Sent: Wednesday, September 24, 2008 8:12 PM
Subject: סיפור לראש השנה

שלום לכולם,
צירפתי סיפור לברכה של ראש השנה.
שכולנו נהיה לראש ולא לזנב ושתהיה לנו שנה מתוקה
אוהבת,
טל-אור
סיפור לראש השנה
כתבה: טלאור-מאירסון

בראש השנה היתי אצל סבתא. אמא הסיעה אותי ראשון והלכה לקחת את אבא. ראיתי איך סבתא עורכת שולחן. ראיתי איך היא מניחה תפוח. ראיתי איך היא מניחה דבש. ושסבתא רצתה לשים צלחות היא אמרה, דניאל רוצה לעזור לי לשים צלחות. אמרתי לא. אז סבתא באה אלי ואמרה, דניאל צריך לעשות מצוות לפני ראש השנה. שאלתי למה? אמרה סבתא שתהיה שנה טובה-ו-מתוקה. בסדר אמרתי. וסבתא אמרה, ילד-טוב הביא לי צלחות עוד הרבה דברים. ואז שגמרתי אמרתי גמרתי וסבתא באה ואמרה, איזה יופי דניאל. ערכת ממש יפה. ואז שמעתי דפיקה טוק-טוק. רצתי לפתוח את הדלת ומי עמד בפתח? אבא ואמא. נתתי להם חיבוק חזק ואז אמא שאלה, מי ערך את השולחן? עניתי, אני-אני בעצמי. אבא אמר לא יאומן וסבתא אמרה, יהיה לנו שנה-טובה ומתוקה.

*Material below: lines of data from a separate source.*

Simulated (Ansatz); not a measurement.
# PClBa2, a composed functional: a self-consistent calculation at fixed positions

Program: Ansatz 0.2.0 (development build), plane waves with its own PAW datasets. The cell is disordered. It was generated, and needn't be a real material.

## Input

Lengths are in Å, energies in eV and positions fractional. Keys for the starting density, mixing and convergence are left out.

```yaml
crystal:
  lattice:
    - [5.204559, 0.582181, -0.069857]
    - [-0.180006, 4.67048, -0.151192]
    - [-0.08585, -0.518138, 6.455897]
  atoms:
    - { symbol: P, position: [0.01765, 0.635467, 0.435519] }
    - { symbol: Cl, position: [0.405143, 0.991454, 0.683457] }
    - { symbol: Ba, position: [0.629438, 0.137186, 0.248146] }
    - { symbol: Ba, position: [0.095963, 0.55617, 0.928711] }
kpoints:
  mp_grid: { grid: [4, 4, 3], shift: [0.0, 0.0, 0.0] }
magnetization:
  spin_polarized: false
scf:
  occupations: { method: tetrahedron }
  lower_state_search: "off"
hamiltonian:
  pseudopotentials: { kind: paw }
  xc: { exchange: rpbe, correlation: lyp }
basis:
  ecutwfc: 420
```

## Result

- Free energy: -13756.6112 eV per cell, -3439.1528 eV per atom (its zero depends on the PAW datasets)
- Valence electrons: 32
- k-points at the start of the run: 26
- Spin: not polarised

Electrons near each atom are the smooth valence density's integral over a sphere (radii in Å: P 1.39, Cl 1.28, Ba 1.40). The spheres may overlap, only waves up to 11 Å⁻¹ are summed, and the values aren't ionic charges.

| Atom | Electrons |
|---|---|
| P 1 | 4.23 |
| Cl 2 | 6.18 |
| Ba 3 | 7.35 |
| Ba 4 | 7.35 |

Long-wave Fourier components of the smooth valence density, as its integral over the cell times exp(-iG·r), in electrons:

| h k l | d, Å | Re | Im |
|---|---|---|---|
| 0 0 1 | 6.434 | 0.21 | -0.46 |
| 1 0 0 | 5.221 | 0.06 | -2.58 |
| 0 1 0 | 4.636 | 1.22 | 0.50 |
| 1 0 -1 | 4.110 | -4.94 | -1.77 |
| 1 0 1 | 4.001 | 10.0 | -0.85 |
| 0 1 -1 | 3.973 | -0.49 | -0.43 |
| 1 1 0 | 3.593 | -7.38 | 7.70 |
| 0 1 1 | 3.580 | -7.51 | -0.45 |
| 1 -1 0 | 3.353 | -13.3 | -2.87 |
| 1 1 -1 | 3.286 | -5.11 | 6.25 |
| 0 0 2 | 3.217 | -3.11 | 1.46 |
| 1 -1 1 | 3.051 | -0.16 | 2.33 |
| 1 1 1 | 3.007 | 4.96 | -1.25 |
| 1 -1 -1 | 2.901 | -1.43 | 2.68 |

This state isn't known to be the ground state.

Sent: Wednesday, September 24, 2008 8:12 PM
Subject: A story for Rosh Hashana

Shalom all,
I attached a story as a Rosh Hashana greeting.
May we all be like a head and not a tail, and may we have a sweet year.
Love,
Tal-Or
A Story for Rosh Hashana
by Tal-Or Mayerson

On Rosh Hashana I was at Savta's [Grandma's]. Ima [Mommy] drove me there first and then went to get Abba [Daddy]. I saw how Savta sets the table. I saw how she places an apple. I saw how she places honey. And when Savta wanted to set the plates she said, Daniel wants to help me set the plates. I said, No. Then Savta came over to me and said, Daniel needs to do Mitzvot [good deeds] before Rosh Hashana. I asked, Why? Savta said, That we might have a good and sweet year. OK, I said. And Savta said, A good boy brought me plates [and] many more things. When I finished I said, I finished. And Savta came and said, Terrific Daniel, you really set [the table] nicely. And then I heard a knock-knock. I ran to open the door and who stood in the entrance? Daddy and Mommy. I gave them a big hug and then Mommy asked, Who set the table? I answered, I did, I did it by myself. Daddy said, Unbelievable, and Savta said, May we have a good and sweet year.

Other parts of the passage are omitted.